On the human consumption side, for example, Baldor is working with a startup juice company near Washington, D.C. MISFIT Juicery is sourcing Baldor produce scraps to make fresh bottled juices. (See related story.)

“How could a carrot juice be any worse or better made with a carrot that’s misshapen or a carrot peel?” McQuillan asks. “Certainly, the quality is not going to be compromised.”

A restaurant group that makes kimchi, a fermented vegetable dish, is testing using Baldor’s castoff cabbage cores.

“We’ve been doing testing with a number of customers,” McQuillan said.

As for animal consumption, Baldor has begun delivering loads of its fresh-cut scraps to Flying Pigs Farm in Shushan, New York. Starting with limited loads to work out the kinks and figure out the logistics — packaging, loading, unloading, etc. — Flying Pigs is taking delivery of 7,000 to 8,000 pounds of the scraps twice a week.

“The pros are it allows the animals to have fresh produce … and it puts pigs back into their traditional role on the farm,” said owner and farmer Michael Yezzi. “That’s essentially been pigs’ role throughout the ages — eating everything that was leftover, and turning that into meat and fat and storing those calories.

“The cons are it’s a little bit more work for us. We have to unload the truck in pallets into the field and empty the containers. But other than that, it’s a relatively easy process.”

Yezzi said the cost is comparable to or a little lower than what he pays for other feed.

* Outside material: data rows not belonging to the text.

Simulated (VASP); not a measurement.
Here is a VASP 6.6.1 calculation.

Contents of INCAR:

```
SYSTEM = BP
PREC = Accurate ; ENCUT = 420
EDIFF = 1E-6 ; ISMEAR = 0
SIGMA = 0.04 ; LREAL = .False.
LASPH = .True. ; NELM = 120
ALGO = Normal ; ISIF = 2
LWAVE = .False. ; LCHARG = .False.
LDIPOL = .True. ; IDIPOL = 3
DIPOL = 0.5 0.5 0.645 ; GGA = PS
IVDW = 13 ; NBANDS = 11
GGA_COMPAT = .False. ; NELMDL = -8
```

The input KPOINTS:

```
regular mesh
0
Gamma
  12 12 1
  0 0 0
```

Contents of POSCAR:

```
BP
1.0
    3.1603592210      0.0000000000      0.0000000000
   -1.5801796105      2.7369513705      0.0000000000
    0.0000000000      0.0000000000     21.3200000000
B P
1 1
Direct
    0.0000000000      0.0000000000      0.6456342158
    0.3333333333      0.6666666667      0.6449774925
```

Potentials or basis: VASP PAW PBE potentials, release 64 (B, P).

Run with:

“By truck, it’s a little over three hours,” McQuillan said. “It doesn’t cost us any more money than it would if we would send it to a transfer station through our regular sanitation, and he is paying us for the product, so we are selling it to him as a feed product for the animals. We’re looking to do more of that.

“The goal is to find a home for all of this product, so it doesn’t even go to transfer stations anymore.”